Queen Victoria's vision for a united Canada is an ongoing progress, writes Youth Speak News' Emily Barber. public domain

Speaking Out: Queen Victoria’s vision for a united Canada still needs work

By  Emily Barber, Youth Speak News
  • May 19, 2017

Victoria Day, which falls on May 22 this year, is much beloved by Canadians, though we suspect the reasons have less to do with paying tribute to the British monarch than enjoying its accompanying long weekend.

Still, as wonderful as an extra day off in the late May sunshine is, the significance of this holiday is worth considering.

Queen Victoria, the Mother of Confederation, was the monarch who finally granted Canada the freedom to make its own laws and govern its own country with minimal British intervention in 1867. She encouraged a nation that had pitted European against First Nation, English against French, Protestant against Catholic, to set aside its differences and become one united Canada. As we approach Canada’s 150 birthday on July 1, let us take a moment to see how Queen Victoria’s vision for a united nation has played out so far.

Unfortunately, the pages of Canada’s history are splattered with injustice, discrimination and difficulty. The residential schools aimed at incorporating aboriginals into mainstream Canadian culture, failing to recognize Canada as a bilingual country until 1969 and the internment of Japanese Canadians during World War II are just some of the issues that illustrate our country’s continuous struggle to become a safe and inclusive haven for all people.

Even now, many issues are on the table that have Canadians questioning ethics and the law: the promotion of abortion in developing countries, immigration policy, relations with our neighbour to the south and the legalization of euthanasia to name a few. Though we have definitely made progress as a nation, becoming a peaceful and united Canada is an ongoing process, and a dream that perhaps can never be fully realized.

Yet, I still feel there is reason to be hopeful for Canada’s future. As a Catholic, I can use my faith to shape my decisions and my opinions in a way that can not only stay true to my beliefs but also benefit society as a whole. And while I do not have the power to change legislation or decide the direction of Canadian policy, I can raise dissent or draw attention to issues. I can write, I can protest, I can cast my vote with care.

If I, as an individual, can do all that, just think of the possibility of an entire nation crying out with one collective voice for equality and peace throughout the world.

We may have our differences, but if we could come together and give idealism a chance, perhaps real change could be made.

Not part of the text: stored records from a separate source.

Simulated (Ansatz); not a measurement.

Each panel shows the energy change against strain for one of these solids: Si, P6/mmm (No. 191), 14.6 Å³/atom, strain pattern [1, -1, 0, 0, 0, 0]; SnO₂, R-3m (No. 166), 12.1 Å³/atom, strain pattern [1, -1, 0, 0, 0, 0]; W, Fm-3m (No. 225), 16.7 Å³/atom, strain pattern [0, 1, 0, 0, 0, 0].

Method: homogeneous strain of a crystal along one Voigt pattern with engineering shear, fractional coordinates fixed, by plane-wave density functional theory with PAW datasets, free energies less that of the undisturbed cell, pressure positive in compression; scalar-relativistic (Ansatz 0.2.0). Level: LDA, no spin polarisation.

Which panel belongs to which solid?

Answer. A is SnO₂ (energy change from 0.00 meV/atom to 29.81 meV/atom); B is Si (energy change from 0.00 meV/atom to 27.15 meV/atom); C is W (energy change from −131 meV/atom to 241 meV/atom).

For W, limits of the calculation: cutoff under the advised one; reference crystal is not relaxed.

So, on this Victoria Day, as we look ahead to Canada Day, celebrate with a hopeful heart and a reflective mind. Remember the past with all its successes and failures. Be mindful of the present with all its joys and trials. Embrace the future with all its uncertainty and possibility.

Happy Victoria Day!

(Barber, 17, is a Grade 12 student at Father John Redmond Catholic Secondary School in Toronto.)